Make no mistake:  Independence Day is one of those movies that should have a high resistance to criticism.  After all, it’s junk-food entertainment of the first order–blustery, big-budget silliness.  I mean, there’s Randy Quaid, staggering around like Otis from Andy Griffith.  And, you’ve got President Bill Pullman rallying the troops with the fury of Henry V at Agincourt.  As a snooty critic, how I can perforate something that already knows how deliriously goofy it is?

And yet, a-here we go!  Those empty calories seem to get a little emptier with every new viewing.  The dialogue gets a little clunkier.  The plot grows a little more contrived.  And then there’s the barrage of amateurish little choices.  (Could they have picked a more on-the-nose song to open the movie than R.E.M.’s “It’s the End of the World as We Know It”?  During the initial invasion, could Quaid’s family be watching something more dead-on than the 1951 version of The Day the Earth Stood Still?) All that’s to say nothing of Roger Ebert’s complaint of how convenient it is for the alien hordes to have a countdown measured in Earth hours, minutes, and seconds.  With classic movies, time seems to gloss over the blemishes.  Here, they’ve become magnified, like a bug frying in the sun.

Filmmakers Dean Devlin and Roland Emmerich (who would dry hump the Godzilla franchise into oblivion for their next magic trick) squish War of the Worlds, Close Encounters, and The Day After into a blender, and then puree it into an unrecognizable goop.  For good measure, they build a cast of characters right out of Airport ’74:  We’ve got the Studly Hero (Will Smith).  The Doomed Sidekick (Harry Connick Jr.).  The Hem-Haw Nerd (Jeff Goldblum).  To round things out, let’s toss in the Love Interest (Margaret Colin), the Drunken Comic Relief (Quaid, duh), and…uh, The President of the United States (Pullman).  But my favorite cliche of all are the old guys they always get the play the Joint Chiefs–or, you know, whatever they are.  These square-jawed, buzz-cutted dudes who inevitably march into the War Room, chomp stogies, and growl at each other.  (“Get me the Secretary of Defense.  THEN WAKE HIM!!!!”)

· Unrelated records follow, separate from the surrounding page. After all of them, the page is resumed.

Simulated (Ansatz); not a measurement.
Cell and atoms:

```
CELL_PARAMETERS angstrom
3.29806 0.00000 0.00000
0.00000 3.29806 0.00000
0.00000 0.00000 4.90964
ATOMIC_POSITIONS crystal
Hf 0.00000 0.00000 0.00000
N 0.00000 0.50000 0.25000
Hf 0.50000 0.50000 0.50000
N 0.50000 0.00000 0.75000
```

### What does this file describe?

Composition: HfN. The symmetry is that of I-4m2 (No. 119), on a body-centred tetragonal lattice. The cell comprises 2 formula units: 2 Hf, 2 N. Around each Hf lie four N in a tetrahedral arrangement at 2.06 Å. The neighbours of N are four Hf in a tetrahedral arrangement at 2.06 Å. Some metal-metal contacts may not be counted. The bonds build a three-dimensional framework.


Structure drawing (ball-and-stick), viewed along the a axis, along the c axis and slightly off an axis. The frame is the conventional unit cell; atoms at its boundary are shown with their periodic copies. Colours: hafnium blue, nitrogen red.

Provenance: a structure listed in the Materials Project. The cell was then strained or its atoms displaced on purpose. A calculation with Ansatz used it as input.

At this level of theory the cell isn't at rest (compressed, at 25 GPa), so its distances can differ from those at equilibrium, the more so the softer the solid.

Naturally, this ragtag group of actors is all we have against a legion of invading squid-monsters.  In the opening scenes of Independence Day, the alien mothership breaks into smaller ships.  The attackers must have consulted a few tourist brochures, because they line up above our precious landmarks:  The Empire State Building, the White House, and the U.S. Bank Building in L.A.  (The filmmakers should’ve studied those brochures a little more, as the Empire State Building doesn’t actually line up with 5th Avenue.)

The aliens’ little egg timer goes off, and they start blowing up all the major cities.  After that, it’s just a matter of which actors are too expensive to die.  Devlin and Emmerich settle the film into a long, talky second act.  The movie focuses on Goldblum, and his attempts to out-nerd the monsters.  Once the writers have pumped enough dialogue to make their script nice and plump, we get a big, nutty conclusion.  If you live to see Randy Quaid whoopin’ and a-hollerin’ like Yosemite Sam, then Independence Day is just your bag.

Your only hope of enjoying any of this overblown hooey is to put your brain in idle mode.  Then, you can focus on some of the good things:  Sturdy, old-fashioned 90s special effects.  David Arnold’s brawny, brass-driven score.  Also, James Rebhorn–the late, great character actor–is perfect as the sniveling, squinty bureaucrat who manages to be an absolute jerkwad, even when It’s the End of the World As We Know It.  (Additional kudos to Robert Loggia, who delivers his ridiculous dialogue with deadly conviction, as if his character was fighting The Battle of the Coral Sea.)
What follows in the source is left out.